The perils (costs) of automated bug finding
A few years ago I was responsible for running automated defect-finding tools (preFIX/preFAST) over a moderately-sized codebase. These tools modelled the code and brute-forced bugs, a lot like fuzzers do today.
The first runs were horrific. Literally thousands of niggly edge cases, each having almost no impact on the user. I tuned the tools to ignore many of these (as a purist, this hurt!) because I knew dropping 5000 defect reports in the database would stop the business for a few weeks to sort out- even just to triage.
I tuned and tuned and eventually got the tools to produce a serviceable number of defect reports that wouldn’t swamp the company.
The problem was - the nature of these defects found by the tools. A defect might read “after the user types ‘bananas’, then on the 41678th loop through this networking stack code, we access memory we don’t own”. These reports were 100% reproducible- they’d been simulated - but they were almost useless.
First, they needed investigation just to understand and triage. Then, the developer would simply hands-down say that it couldn’t happen in the real world (way more than they normally do). After a long conversation where I convinced them that it COULD and indeed HAD happened, they would begin investigating these infernally complex and detailed situations. Often they’d have to dig through many levels of code they were unfamiliar with, meaning talking to other colleagues, so distracting a whole bunch of people; sometimes they would pull on a thread that would take them down a deep rabbit hole which showed up bugs in the underlying architecture, at which point we have system architects involved, aggressively defending their design.

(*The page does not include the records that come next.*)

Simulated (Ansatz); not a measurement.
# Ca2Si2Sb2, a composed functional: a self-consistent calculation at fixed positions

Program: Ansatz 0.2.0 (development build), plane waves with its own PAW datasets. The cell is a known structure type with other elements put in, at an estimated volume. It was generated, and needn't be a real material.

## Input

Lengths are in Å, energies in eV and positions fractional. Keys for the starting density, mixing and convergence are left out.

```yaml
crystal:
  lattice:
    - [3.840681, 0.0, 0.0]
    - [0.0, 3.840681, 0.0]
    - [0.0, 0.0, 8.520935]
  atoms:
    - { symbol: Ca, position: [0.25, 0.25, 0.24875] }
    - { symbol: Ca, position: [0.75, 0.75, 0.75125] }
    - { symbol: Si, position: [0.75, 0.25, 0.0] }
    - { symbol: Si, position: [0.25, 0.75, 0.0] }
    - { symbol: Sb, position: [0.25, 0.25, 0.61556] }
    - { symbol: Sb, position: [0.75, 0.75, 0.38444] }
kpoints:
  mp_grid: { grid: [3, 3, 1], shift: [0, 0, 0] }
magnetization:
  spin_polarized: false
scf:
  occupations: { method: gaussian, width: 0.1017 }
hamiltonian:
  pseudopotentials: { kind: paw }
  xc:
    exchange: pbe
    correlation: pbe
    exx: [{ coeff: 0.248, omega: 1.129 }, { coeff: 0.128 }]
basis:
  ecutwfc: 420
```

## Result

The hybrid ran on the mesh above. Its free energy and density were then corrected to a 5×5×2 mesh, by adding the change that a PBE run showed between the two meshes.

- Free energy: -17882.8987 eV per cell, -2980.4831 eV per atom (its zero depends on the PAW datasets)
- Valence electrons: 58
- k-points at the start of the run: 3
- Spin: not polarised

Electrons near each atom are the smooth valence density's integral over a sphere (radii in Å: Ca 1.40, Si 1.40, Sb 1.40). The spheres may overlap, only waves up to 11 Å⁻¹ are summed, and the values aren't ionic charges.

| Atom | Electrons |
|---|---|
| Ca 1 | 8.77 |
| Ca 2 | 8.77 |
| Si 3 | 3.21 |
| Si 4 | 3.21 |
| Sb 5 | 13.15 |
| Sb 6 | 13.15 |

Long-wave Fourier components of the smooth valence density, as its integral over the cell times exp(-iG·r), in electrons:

The bottom line is that these bugs were the most expensive bugs to fix I’ve ever come across, for (usually) very little value to the company. Spending resource on them meant we were missing some big user-facing bugs, which was much more visible and consequently painful for everyone involved.
After a few months grappling with making these tools fit into our organisation profitably, I quietly stopped using them.
Nobody noticed.
I did some analysis of defect find and fix rates afterwards (just to make sure I hadn’t goofed!) and there was no noticeable difference between with and without the tools.
My conclusion was that this way of finding defects has a VERY limited application. When you can turn on a tap and find 1000 real, reproducible defects at will, you need to be extremely careful how you action those reports- and my honest feeling is that they’re probably best ignored.